Here we get a narrative turn of great import: According to the anecdote, many years later, Holt – now a respected jurist far removed from his “raking” days – “went into circuit into the same county.” 34 There Holt presided over a witchcraft case, the said witch being charged with having a spell “with which she could either cure such cattle as were sick or destroy those that were well.” 35 This “spell” was not an incantation, but a charm that the local people had seized and now presented in court: “It appeared to be a dirty ball, covered with rags, and bound many times round with packthread.” 36 Much to Holt’s surprise, when he removed its coverings “with great deliberation one after another,” he found his own original parchment with his “few unintelligible words in courthand,” still visible on it. 37 Holt “changed color and sate silent.” 38 How embarrassing for the great Justice, the man who had made pretending to be a witch an oft-prosecuted offense, to be caught pretending to witchcraft himself. Forced by conscience to admit his role in “witchcraft,” Holt told the jury that “this bauble which you suppose to have the power of life and death,” was only “a senseless scrawl which I wrote with my own hand.” 39 According to the anecdote, that moment “had such an effect upon the minds of the people, who now blushed at the folly and cruelty of their zeal” that it ended witchcraft trials in the region. 40
The story emphasizes the affective changes of both Holt and his immediate audience: Holt “changed color;” his audience, recognizing “the cruelty of their zeal,” then “blushed.” 41 But that The Tell-Tale embedded this anecdote in a volume meant to “enthuse joy” suggests its intended impact on its readers (and perhaps listeners). Framed affectively, the anecdote contains a number of affectively, even affectionately, represented radical changes. 42 The power of what purported to be the written law (a bit of courthand which turned out to be a “senseless scrawl”) over people’s imaginations, the “witchcraft” Holt could both enact and – as a member of the judiciary – end, the fictionalization of Holt’s past (for this story is either wholly fictional or at best a very embroidered version of the truth) and the narration of his meticulous and embarrassed attempt to sever his own fiction-making from law, all of these figure in accounts of changes in attitudes not only towards witchcraft but to the law that typified this period. Perhaps the anecdote did “diffuse joy” as The Tell-Tale promises: it encourages listeners to react with satisfaction to Holt’s generous, self-deprecating act and to find satisfaction in the denouement of the story. In doing so, the anecdote makes visible the connection between the affects that narrative can elicit and the purportedly authoritative and “real” workings of law, between feelings of both groups and individuals, and their relationship to larger cultural trends and to legal decision-making. Reading it from this perspective reveals that Holt’s personal bildungsroman was also a societal and jurisprudential bildungsroman while it encourages us to reexamine Holt’s relationship to anecdotal fictions and law. It is a story in which the wizardry of fiction casts an emotive spell on the law, and in doing so demonstrates law’s interdependence with narrative fiction and various affects it both represents and elicits.

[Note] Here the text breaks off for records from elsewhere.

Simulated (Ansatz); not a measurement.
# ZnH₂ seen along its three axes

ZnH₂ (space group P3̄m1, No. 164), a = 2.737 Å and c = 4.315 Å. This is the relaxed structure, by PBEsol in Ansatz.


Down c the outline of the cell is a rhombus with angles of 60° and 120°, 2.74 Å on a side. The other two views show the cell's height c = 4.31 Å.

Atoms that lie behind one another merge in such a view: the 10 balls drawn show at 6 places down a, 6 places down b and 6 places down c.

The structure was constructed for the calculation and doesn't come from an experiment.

A close reading (or at least a closer reading) allows me to be more specific, to address the ways the story of Holt’s witchy ways gives affective and aesthetic form to and helps make emotively palatable a number of related but different and conflicting dichotomies underlying the law of the period – those between the oral and the literate, between popular and high culture, between the country and the city, and between superstition and science – even as or perhaps because it contains them in a progressive narrative arc that both represents synchronic events as diachronic and events occurring at a distance from each other as collapsed into one space. In short, the story is much more than an individualized slice of a famous life or, for that matter, a quaint tale of how old superstitions were laid to rest. Instead it represents part of an effort to communicate and gain acceptance for a new normative ideal, one in which the literate has trumped the oral, high culture has trumped popular culture, science has trumped superstition, and all of it has occurred some time in the past and without regard to England’s geographical differences. In offering all of this, it functioned not so much as a disruptive moment as some anecdotal theory suggests, but instead as a narrative that neatly arranged diverse and contradictory particulars under the banner of a general consensus meant to be felt as well as thought. Yet, the anecdote contains within it the seeds of disruption, in its complex portrayal of a critique of legal writing and judicial authority and its papering over of the gap between superstition and science, between the rural poor and the urban, educated elite. In the end, the anecdote subsumes radical change to the building of an affective community that erases differences under the assumption of shared warmth and communal spirit. That the affective and emotive elements of the tale control its general tendency suggests affect’s ability to moderate communal responses even to radical change.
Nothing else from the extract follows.